BIBLIOGRAPHY
KALIR AND JANNAI.
Graetz.—III, 4.
Translations of Poems in Editions of the Prayer-Book,
and J.Q.R.,
VII, p. 460; IX, p. 291.
L.N. Dembitz,—Jewish Services, p. 222 seq.
CHAPTER VIII
SAADIAH OF FAYUM
Translation of the Bible
into Arabic.—Foundation of a Jewish
Philosophy of Religion.
Saadiah was born in Fayum (Egypt) in 892, and died in Sura in 942. He was the founder of a new literature. In width of culture he excelled all his Jewish contemporaries. To him Judaism was synonymous with culture, and therefore he endeavored to absorb for Judaism all the literary and scientific tendencies of his day. He created, in the first place, a Jewish philosophy, that is to say, he applied to Jewish theology the philosophical methods of the Arabs. Again, though he vigorously opposed Karaism, he adopted its love of philology, and by his translation of the Bible into Arabic helped forward a sounder understanding of the Scriptures.

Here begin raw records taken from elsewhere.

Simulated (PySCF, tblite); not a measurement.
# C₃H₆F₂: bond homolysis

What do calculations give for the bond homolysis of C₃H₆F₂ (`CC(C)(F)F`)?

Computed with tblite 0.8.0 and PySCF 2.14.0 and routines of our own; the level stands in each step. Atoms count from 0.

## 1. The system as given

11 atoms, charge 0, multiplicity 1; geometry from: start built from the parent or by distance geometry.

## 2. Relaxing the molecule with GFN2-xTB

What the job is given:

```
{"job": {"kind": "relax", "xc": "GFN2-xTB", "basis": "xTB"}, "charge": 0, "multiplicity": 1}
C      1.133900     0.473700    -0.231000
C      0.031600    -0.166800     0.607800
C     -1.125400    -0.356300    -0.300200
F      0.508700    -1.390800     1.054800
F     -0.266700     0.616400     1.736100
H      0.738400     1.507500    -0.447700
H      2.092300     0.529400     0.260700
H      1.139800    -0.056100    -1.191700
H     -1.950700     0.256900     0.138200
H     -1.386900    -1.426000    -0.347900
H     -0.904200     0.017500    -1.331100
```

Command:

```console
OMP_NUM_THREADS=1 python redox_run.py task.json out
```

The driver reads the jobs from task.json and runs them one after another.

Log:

At the age of thirty-six Saadiah received a remarkable honor; he was summoned to Sura to fill the post of Gaon. This election of a foreigner as head of the Babylonian school proves, first, that Babylonia had lost its old supremacy, and, secondly, that Saadiah had already won world-wide fame. Yet the great work on which his reputation now rests was not then written. Saadiah’s notoriety was due to his successful championship of Rabbinism against the Karaites. His determination, his learning, his originality, were all discernible in his early treatises against Anan and his followers. The Rabbinites had previously opposed Karaism in a guerilla warfare. Saadiah came into the open, and met and vanquished the foe in pitched battles. But he did more than defeat the invader, he strengthened the home defences. Saadiah’s polemical works have always a positive as well as a negative value. He wished to prove Karaism wrong, but he also tried to show that Rabbinism was right.
As a champion of Rabbinism, then, Saadiah was called to Sura. But he had another claim to distinction. The Karaites founded their position on the Bible. Saadiah resolved that the appeal to the Bible should not be restricted to scholars. He translated the Scriptures into Arabic, and added notes. Saadiah’s qualifications for the task were his knowledge of Hebrew, his fine critical sense, and his enlightened attitude towards the Midrash. As to the first qualification, it is said that at the age of eleven he had begun a Hebrew rhyming dictionary for the use of poets. He himself added several hymns to the liturgy. In these Saadiah’s poetical range is very varied. Sometimes his style is as pure and simple as the most classical poems of the Spanish school. At other times, his verses have all the intricacy, harshness, and artificiality of Kalir’s. Perhaps his mastery of Hebrew is best seen in his “Book of the Exiled” (Sefer ha-Galui), compiled in Biblical Hebrew, divided into verses, and provided with accents. As the title indicates, this book was written during Saadiah’s exile from Sura.